He said he felt the movement and intensity of the piece made it particularly entertaining. Sigetti also appreciated the performers’ expressiveness and enthusiasm.
“As they perform,” he said, “you can tell they’re completely into what they’re doing.” The gestures and motions of the string quartet made “Out of Africa” feel like a theatrical experience as much as a musical event.
The second piece was Professor Kuss’ personal composition, “Gospel Songs: 1855.” The silence that remained among the attendees between movements showed the respectfulness and admiration that the crowd felt for this beautiful music.
Before the quartet broke for intermission, they performed Kevin Volans’ String Quartet No. 1, “White Man Sleeps.”
This piece, as Beckmann explained at the beginning of the event, has a specific historical significance. This kind of composition was originally performed by Africans during all-night festivals in the summers.
The changes in dynamics thus reflect the courteous moments that the performers had for their sleeping white masters; the stark, abrupt variances in volume symbolize the moments in which the dancers would use only the rattles on their feet to keep the rhythm of the music.
During the intermission, Justin Ellenberg, a music major, said that he couldn’t really express his overall reaction to the performances.
“All the pieces are amazing and they’re playing fantastically,” Ellenberg said. “Mark Kuss is a professor of mine so this is really relevant to what we’re doing in class,” he added.

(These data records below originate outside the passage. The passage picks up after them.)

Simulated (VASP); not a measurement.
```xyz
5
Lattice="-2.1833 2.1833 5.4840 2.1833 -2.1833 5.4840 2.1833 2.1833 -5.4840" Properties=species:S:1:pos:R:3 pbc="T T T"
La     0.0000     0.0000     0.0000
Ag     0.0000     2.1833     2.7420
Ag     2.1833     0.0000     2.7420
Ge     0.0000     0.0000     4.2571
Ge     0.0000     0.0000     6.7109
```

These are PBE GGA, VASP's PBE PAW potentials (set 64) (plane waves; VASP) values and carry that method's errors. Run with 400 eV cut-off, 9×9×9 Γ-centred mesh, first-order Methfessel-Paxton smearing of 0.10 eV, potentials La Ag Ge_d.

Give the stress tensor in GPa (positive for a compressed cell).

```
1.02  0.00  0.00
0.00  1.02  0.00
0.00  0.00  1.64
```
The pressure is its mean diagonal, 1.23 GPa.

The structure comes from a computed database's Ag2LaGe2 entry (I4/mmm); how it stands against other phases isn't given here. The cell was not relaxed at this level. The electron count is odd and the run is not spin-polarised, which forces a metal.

Many faculty members, including the majority of the music department and the Dean of the School of Arts and Sciences, Dr. DonnaJean Fredeen, were also in attendance for “Out of Africa.” Fredeen was one of several administrators involved in bringing Music Haven to campus at the beginning of last semester.
“I heard them perform last year at an event,” she said, “and I was really impressed.”
The musicians returned to the stage shortly thereafter for their final piece, Steve Reich’s “Different Trains.” As Beckmann explained prior to the performance, Reich was a composer at the forefront of modern music in the 60s who helped introduced electronic music and sounds.
“He pre-dated sampling and DJing…and pioneered the idea of phasing,” Beckmann said.
The quartet’s rendition of Reich’s “Different Trains” incorporated a variety of audio clips and speech recordings along with the live musicians.
The overall effect was spooky and suspenseful; the song truly seemed to tell Reich’s story through a variety of elements – dynamics, tempo, and the electronic clips. The looping phrases including statements like “one of the fastest trains,” and “from New York to Los Angeles.”
Benn, who performed on viola throughout the night, admitted that this piece was the most difficult to coordinate.
“Lining everything up with the tape…to get the music to sound like the voices [was really challenging],” Benn said.
Whatever difficulties the musicians experienced during their preparations, the final product was exceptional.
The sequence of songs throughout the evening reflected well the integration of African and American music and resulted in a unique and entertaining concert.